Lee Yuan-tseh Has Nothing To Do with Nation’s Educational Reform Fiasco?”

 

Source: Taipei-based China Times November 24, 2016

 

Prudence Chou (周祝瑛),

Professor at National Chengchi University

 

Prudence Chou (周祝瑛), a professor of education at National Chengchi University, contributed an article titled  “Lee Yuan-tseh Has Nothing To Do with the Nation’s Educational Reform Fiasco?” to the Taipei-based China Times on November 24. The following is an excerpt of the article:

In his newly-published autobiography, Lee Yuan-tseh (李遠哲), a former president of the Academia Sinica, rebutted former President Lee Teng-hui’s (李登輝) recent claims that he was responsible for the failure of the nation’s educational reforms starting in the 1990s.

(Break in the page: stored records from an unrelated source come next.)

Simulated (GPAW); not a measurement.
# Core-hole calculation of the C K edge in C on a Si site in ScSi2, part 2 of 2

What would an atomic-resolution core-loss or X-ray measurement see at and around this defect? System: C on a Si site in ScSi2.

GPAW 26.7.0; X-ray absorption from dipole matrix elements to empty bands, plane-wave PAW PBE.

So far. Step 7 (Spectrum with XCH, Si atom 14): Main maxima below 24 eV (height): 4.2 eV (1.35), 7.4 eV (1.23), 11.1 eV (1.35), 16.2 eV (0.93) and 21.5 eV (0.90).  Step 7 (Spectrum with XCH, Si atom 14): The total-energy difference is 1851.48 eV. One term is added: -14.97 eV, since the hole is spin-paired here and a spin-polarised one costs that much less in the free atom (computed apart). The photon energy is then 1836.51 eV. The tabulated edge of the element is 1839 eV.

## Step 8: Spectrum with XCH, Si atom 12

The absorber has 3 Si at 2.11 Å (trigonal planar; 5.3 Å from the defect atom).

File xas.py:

Lee Yuan-tseh, who chaired the nation’s Educational Reform Committee (1994-1996), wrote that the educational reforms failed because then President Lee Teng-hui (李登輝) chose to support then Education Minister Wu Jin’s (吳京) proposals, not those of the Educational Reform Committee. However, many have questioned why Lee Yuan-tseh shifted responsibility to Wu Jin, who passed away in 2008.

Lee Yuan-tseh wrote that the Educational Reform Committee had proposed to “increase the number of high schools and universities.” But in his newly-published autobiography, he argues that “high schools and universities” were meant to be “public high schools and national universities.” However, this could not be further from the truth.    

In December 1996, the government published an education reform report, saying that Taiwan would move towards establishing more “comprehensive high schools” while reducing the number of vocational schools and five-year colleges. Later on, Lee Yuan-tseh echoed that proposal on various occasions, saying that it was necessary to streamline the nation’s high school education system and phase out vocational high schools. At the time, the Education Ministry dared not to voice opposition and declared that “comprehensive high schools” would be the pillar of the nation’s high school education system.      

Lee Yuan-tseh’s proposals on educational reforms gained ground as numerous education groups took to the streets to urge the government to increase the number of “high schools and universities” on April 10, 1994 in order to allow more young people to attend universities. Wu Jin, who served as Education Minister from 1996 to 1998 under then President Lee Teng-hui, paved the way for the cause as he proposed “opening a second freeway for the nation’s vocational education system.” In 1999, the government began to lift the ban on the number of vocational colleges allowed to be elevated to universities each year. From that time, a large number of universities were newly established in Taiwan.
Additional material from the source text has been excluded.